Take the topic of School Law or more specifically, school law cases concerning infractions of city and state law by students or staff.  Engage students in considering specific issues which resonate locally, statewide, nationally and internationally.  Have them read about a local student school law case in print or online and then react it.

In New York City in the first months of 2015, Mayor Bill de Blasio and the Schools Chancellor Carmen Farina decided to change the NYC school law banning student cell phone use in all city schools.  They strongly suggested, although individual school principals still could make a joint decision with teachers, parents and administrators, that students needed to have access to their cell phones at times during the school day so that they could call their parents and their parents could be in touch with them. 

At Middle School /IS 62-Ditmas-in Kensington , Brooklyn, NYC, the sixth graders in our ethnically diverse class (including Jamaican, Dominican, Uzbek, and Bengali students, plus native born Brooklynites) were very “into” this issue, since many of them carried cell phones in their back packs.  According to the ongoing school regulations of Principal, Kevorkian, they could not use their cell phones during class or lunch, and had to keep them turned off in their back packs.  If the phones were discovered being used in class or lunch or hallways, they were confiscated for the day by the Dean and returned later to be taken home at the end of the school day.

The students were excited about the Mayor and School’s Chancellor created opportunity for their school to revise its ban on students carrying and using cell phones during the school day.  They listened intently to the news and carefully read for details and arguments in favor of lifting the NYC public school system citywide cell phone ban.

 STEP 2:  The students each wrote their personal reactions to the news.  These were framed as persuasive paragraphs with the purpose of getting a peer or adult reader to agree with the point of view presented.  The students worked in small groups of three to four, sharing their key persuasive reactions to school law news.  PowerPoint turned out to be an effective resource to support this activity.

The students used the software’s “Callouts” feature to insert dialogue bubbles of various shapes carrying portions of their writing.  This process dignifies each student voice, giving it enhanced presence and stature.  The students also included photos of themselves in their slides, as well as searching for and importing images they felt enhanced their positions. Music chosen by the students to accompany their text and images can be imported as well, by the way.

STEP 3:  While the slide presentations involve group work and writing persuasive paragraphs, they do not have to be the only product produced from this school law and literacy skills unit. The basic student persuasive arguments can also become the written supports for conducting an open public forum about a controversial school law topic; one that will be recorded and posted as a podcast. This conversation can involve students first sharing their reactions to the topic and then reacting to one another’s commentary, allowing the student to learn and appropriately use statements such as these:  “Building on what ____ said,”  “In response to _____ I must respectfully disagree  because _______,”  ”Another point not yet mentioned _____” and “I also agree with what ____ said .”  As each student takes the floor, he or she is urged to speak loudly and slowly, enunciating every word.  The students are alerted to the fact that their discussion will be recorded for a podcast.  They also sample some past school podcasts from their website and the archives as preparation. 

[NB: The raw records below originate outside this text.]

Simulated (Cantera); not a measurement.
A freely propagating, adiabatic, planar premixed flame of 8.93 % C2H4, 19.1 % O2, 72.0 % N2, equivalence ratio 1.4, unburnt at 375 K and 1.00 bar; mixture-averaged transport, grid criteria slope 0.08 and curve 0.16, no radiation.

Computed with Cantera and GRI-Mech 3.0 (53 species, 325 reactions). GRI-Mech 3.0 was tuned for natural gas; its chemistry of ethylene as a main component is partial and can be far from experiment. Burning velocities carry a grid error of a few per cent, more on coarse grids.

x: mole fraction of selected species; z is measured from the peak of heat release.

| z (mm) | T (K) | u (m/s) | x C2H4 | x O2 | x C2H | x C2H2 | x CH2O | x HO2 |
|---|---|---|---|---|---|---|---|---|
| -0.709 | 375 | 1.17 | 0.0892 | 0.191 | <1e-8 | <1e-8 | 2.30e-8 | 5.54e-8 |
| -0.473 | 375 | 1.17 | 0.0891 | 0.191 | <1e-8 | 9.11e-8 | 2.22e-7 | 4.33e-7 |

Step 4:  A student host or emcee of the Podcast is chosen and asked to prepare a short introduction to contextualize the student research into the topic.  A student sound engineer is also chosen who will handle the audio recording (we use Audacity, a free, downloadable software).  The assembled students are cautioned about shifting in their seats or tapping pencils; things can ruin the quality of the sound recording.   They are shown how to lean in to the mike and how to pitch their comments so that the recording levels are acceptable.   The sight of the recording in progress is one that can raise the spirits of any teacher, particularly one focused on inculcating students into the ways of a discussant community, in which students share views and listen to peers attentively. 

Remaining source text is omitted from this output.